It’s eerily quiet here this week.
After attending a gorgeous Willis Family Farm wedding — which, by the way, made my personal wedding “Top 5” ranking — (congrats to the beautiful newlyweds, Beth and Jake), and after staying at the fabulous Tyner Pond Farm where we got to herd pigs (yes, details forthcoming), we left Sam in Indiana to visit with friends and hightailed it home to deliver Gus, Mary Claire, and George to Camp Lake Stephens in Oxford, MS for a hotter-than-Hades week of adventure. (Trust me. It was THAT hot. I’m pretty sure they’re swimming in the river Styx this week.)
I miss them.
Oh, sure, Chris and I talked about how much partying and reveling in the kid-free silence we were going to do. (And I think he actually meant it.) But I can’t stop thinking about them, can’t stop worrying about them, can’t stop obsessively checking the camp pictures to spot their red-cheeked, dirty, little faces.

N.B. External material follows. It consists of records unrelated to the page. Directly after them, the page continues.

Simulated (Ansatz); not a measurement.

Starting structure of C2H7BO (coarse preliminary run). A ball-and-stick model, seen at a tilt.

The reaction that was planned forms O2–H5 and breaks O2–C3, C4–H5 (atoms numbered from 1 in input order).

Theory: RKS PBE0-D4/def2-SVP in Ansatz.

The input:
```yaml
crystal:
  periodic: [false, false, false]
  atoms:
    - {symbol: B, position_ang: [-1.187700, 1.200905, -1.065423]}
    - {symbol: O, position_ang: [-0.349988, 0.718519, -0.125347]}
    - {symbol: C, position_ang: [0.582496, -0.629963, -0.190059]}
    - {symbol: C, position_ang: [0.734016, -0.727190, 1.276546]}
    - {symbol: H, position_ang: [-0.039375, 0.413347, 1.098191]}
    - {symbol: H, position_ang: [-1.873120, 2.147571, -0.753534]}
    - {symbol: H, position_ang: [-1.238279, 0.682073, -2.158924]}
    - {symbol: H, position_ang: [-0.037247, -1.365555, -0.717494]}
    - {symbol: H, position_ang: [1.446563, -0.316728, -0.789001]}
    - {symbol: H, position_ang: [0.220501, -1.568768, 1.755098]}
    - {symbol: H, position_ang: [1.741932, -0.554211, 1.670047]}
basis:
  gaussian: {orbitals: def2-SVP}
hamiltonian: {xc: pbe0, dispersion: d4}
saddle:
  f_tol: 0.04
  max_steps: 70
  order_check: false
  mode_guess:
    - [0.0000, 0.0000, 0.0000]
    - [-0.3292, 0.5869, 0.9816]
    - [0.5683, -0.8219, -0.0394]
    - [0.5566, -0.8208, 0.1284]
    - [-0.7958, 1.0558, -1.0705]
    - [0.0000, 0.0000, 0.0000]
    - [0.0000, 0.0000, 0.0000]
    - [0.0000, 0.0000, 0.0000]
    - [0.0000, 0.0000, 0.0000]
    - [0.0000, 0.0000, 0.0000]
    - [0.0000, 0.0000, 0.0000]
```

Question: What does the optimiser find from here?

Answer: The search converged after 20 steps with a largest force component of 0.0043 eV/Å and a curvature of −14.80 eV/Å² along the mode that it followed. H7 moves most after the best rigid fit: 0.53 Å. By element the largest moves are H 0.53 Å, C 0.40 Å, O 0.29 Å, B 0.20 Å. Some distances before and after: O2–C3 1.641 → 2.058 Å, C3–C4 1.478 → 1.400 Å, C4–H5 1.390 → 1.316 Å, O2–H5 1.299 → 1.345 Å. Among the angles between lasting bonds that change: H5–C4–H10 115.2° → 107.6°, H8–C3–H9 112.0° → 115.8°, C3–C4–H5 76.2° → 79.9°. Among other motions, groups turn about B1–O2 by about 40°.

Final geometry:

These three love camp. They LOVE it. But this is a new camp in a new state with new friends. Fabulous new friends, but new friends, nonetheless. When they ventured to Spring Hill in Indiana, they knew lots of kids. Here? Not so much.
So on the glass-half-full side, there are great opportunities to make lots of new buddies and to create fabulous memories. And on the glass-half-empty side, they could be sitting lakeside, alone, aching with homesickness and general despair, picking at their scabs, and scratching their chigger bites until they bleed.
Camp Rancho Framasa in Brown County, Indiana, was always a liberating growth experience for me. I went with old friends, made new friends, overcame some Jason/Friday the 13th-related fears (well, mostly. I still — every once in a while — envision that horrifying, heart-stopping final scene when he jumps out from the depths of the lake to take the last soldier down. I think that’s known as “being scarred for life…”), and pretended I was sick so I wouldn’t have to eat tuna from a can on camp-out night. I remember the exhilaration of having crushes on my counselors and the few silent tears I shed at night when I thought about my mom at home alone — with just my sister to keep her company. How in the world did they survive without me?
When we said our goodbyes on Monday, all three of the kiddos seemed a bit nervous, a little apprehensive. George was the first camper to arrive in his cabin. He reluctantly let me take his picture, said nothing as we made his bed, hugged me briefly before we departed. The goodbye was much too short, not nearly dramatic enough. A true Anderson goodbye, after all, can last for days. Chris knows to give me the 2-hour warning before it’s time to depart from an extended family gathering.
Mary Claire was the first girl in her cabin, too. Her sweet counselor, Audrey, showed her the ropes. MC seemed happy, content — with just a touch of anxiety. She’s not a fan of mean girls. Fingers crossed that there are no mean girls in her cabin. Toes crossed that she’s not the mean girl in her cabin.
Gus… well, he was Gus. He settled in, jumped on the slack line, and promptly gave a good, loud, guttural, “Jesus!” when he tumbled into the grass. Yes, this is a Christian camp. Yes, we’ve talked to him ad nauseum about that pesky “taking the Lord’s name in vain” habit he’s acquired. We’re fully expecting to get a call from the camp director sadly informing us that he dropped a “GDMF’er” while riding down the zip line. He never stops surprising us, that one. He inherited his Mama’s sailor mouth and even less of a filter than I possess.
I texted Sam while he was being transported to his friend’s house in Zionsville. I said, “Have fun. Be polite. Remember to say thank you.”
His text response?
I haven’t heard from him since.
We gave him $100 to get through the week. I’m afraid he bought himself a new pair of lacrosse cleats the second we pulled away and is spending the remainder of the week foraging for food.
I’ve talked before about these little goodbyes. About how challenging it is to loosen my iron grip so these kiddos can test out their own wobbly colt legs. I know they need to. I know they have to. I know they want to. And in all honesty, I want it for them.
And I also want to look at online camp pictures and see them smiling — with their arms draped around new-found friends. I’d also like to see them in different outfits from day to day — to acknowledge that they’ve actually changed clothes at least once. I want to make sure they’re not getting sunburned, or being eaten alive by mosquitoes, or being attacked by ticks, or being chased by crazy Mississippi coyotes.
When we dropped them off, it was 102 degrees. You know what that means? Heat exhaustion.
Or as Chris points out, it might simply mean hot, sweaty, kid fun and a couple of large bodies of water to jump into for cooling purposes. Yes. I like that scenario much better.